Shadi Abu Zeid

Job:
Medium:
Beats Covered:
Gender:
Local or Foreign:
Freelance:

Shadi Abu Zeid, who produces a satirical news program called "The Rich Content," has been detained since May 2018 on charges of joining a banned group and spreading false news. A court ordered his release in April 2019, but the journalist remains in custody and authorities have repeatedly renewed his pretrial detention.  

Plainclothes state security officers arrested Abu Zeid in a dawn raid on his family home on May 6, 2018, according to the independent Egyptian news website Mada Masr and BBC Arabic. Abu Zeid’s sister Roula wrote in a Facebook post that day that security forces seized all of the computers and phones in the house. She said that the security forces prevented her from following them when they left the house.

On May 8, a state security prosecutor ordered Abu Zeid to be detained for 15 days on charges of publishing false news and joining a banned group, BBC Arabic and the privately-owned Egyptian news website Masrawy reported. The prosecutor did not disclose the reason for the charges, according to reports.

Abu Zeid is being held in Tora prison and prosecutors repeatedly renewed his pretrial detention period, his sister wrote in a 2018 Facebook post. 

Abu Zeid produced "The Rich Content," which was published on YouTube and Facebook since June 2015. In 2018, it had about 16,400 subscribers. He covers general news topics and features interviews with people on the street on politics and social issues. In a profile about him published by Mada Masa in November 2018, the journalist is described as doing "social comedy" to confront issues such as religious prejudice and sexual harassment. 

Until January 2016, Abu Zeid worked as a correspondent for the satirical news program "Abla Fahita," which aired on the privately owned Capital Broadcasting Channel, according to Mada Masr. Egypt’s media regular ordered the show off air for allegedly promoting terrorism, according to news reports.

Abu Zeid was one of at least two journalists arrested as part of a larger crackdown and mass trial known as case 621 in which over 40 defendants are accused of false news and being members of a banned group.

The arrest came as Egypt’s crackdown on the press deepened in 2018; authorities ratcheted up their rhetoric against media outlets as President Abdel Fattah el-Sisi ran for and won re-election.

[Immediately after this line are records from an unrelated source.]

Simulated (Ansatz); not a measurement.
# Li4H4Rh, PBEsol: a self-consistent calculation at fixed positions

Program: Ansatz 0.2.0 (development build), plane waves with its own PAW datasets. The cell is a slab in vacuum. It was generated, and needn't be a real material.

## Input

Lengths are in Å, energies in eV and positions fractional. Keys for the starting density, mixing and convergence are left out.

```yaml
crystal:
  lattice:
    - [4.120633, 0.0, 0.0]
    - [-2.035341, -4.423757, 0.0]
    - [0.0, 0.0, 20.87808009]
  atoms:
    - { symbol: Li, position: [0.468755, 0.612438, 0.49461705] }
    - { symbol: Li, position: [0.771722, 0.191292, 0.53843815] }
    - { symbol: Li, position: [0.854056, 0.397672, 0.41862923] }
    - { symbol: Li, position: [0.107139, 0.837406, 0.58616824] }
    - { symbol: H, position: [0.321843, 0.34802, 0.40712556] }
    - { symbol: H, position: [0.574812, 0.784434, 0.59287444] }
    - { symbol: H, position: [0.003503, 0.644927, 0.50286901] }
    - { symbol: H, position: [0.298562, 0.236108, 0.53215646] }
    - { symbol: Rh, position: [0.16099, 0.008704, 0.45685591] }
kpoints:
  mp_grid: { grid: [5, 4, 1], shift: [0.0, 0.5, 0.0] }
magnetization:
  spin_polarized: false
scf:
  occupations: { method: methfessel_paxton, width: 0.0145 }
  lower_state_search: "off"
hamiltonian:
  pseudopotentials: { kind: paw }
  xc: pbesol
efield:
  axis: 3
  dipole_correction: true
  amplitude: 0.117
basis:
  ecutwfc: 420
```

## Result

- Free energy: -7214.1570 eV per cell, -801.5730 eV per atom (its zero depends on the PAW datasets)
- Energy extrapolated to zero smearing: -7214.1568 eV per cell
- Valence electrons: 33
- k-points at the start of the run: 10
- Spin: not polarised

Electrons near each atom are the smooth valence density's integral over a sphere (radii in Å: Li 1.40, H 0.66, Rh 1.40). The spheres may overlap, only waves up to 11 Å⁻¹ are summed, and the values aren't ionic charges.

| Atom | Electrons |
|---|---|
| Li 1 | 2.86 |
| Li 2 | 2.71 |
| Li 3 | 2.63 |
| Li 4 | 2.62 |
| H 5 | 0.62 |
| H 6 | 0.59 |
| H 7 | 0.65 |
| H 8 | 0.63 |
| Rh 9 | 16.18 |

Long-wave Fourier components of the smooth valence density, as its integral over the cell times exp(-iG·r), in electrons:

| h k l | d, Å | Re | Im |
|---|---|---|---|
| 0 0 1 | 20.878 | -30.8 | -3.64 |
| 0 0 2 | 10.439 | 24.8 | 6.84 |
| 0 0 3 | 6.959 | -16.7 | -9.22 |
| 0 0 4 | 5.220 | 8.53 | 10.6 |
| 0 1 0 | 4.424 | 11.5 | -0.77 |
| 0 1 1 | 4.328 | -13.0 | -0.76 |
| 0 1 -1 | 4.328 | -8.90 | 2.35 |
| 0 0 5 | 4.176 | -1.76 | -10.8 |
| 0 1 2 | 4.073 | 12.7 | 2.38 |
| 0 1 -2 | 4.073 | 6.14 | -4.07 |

On April 6, 2019, a Cairo criminal court ordered Abu Zeid to be released on probation but on April 8, before he was released, the court accepted a prosecutor’s appeal to keep the journalist detained for a further 45 days, according to a Facebook post from his sister, Roula Abu Zeid, and local news reports

Since then, the court has repeatedly renewed his detention period, including on September 18, according to Roula and reports. 

On January 13, 2019, a prosecutor granted Abu Zeid a furlough to attend his father’s funeral, according to Mada Masr, and the American news outlet Al-Hurra.

As of late 2019, the Ministry of Interior, which has oversight of the police and prison system, and the prosecutor general’s office had not answered CPJ’s emails requesting comment.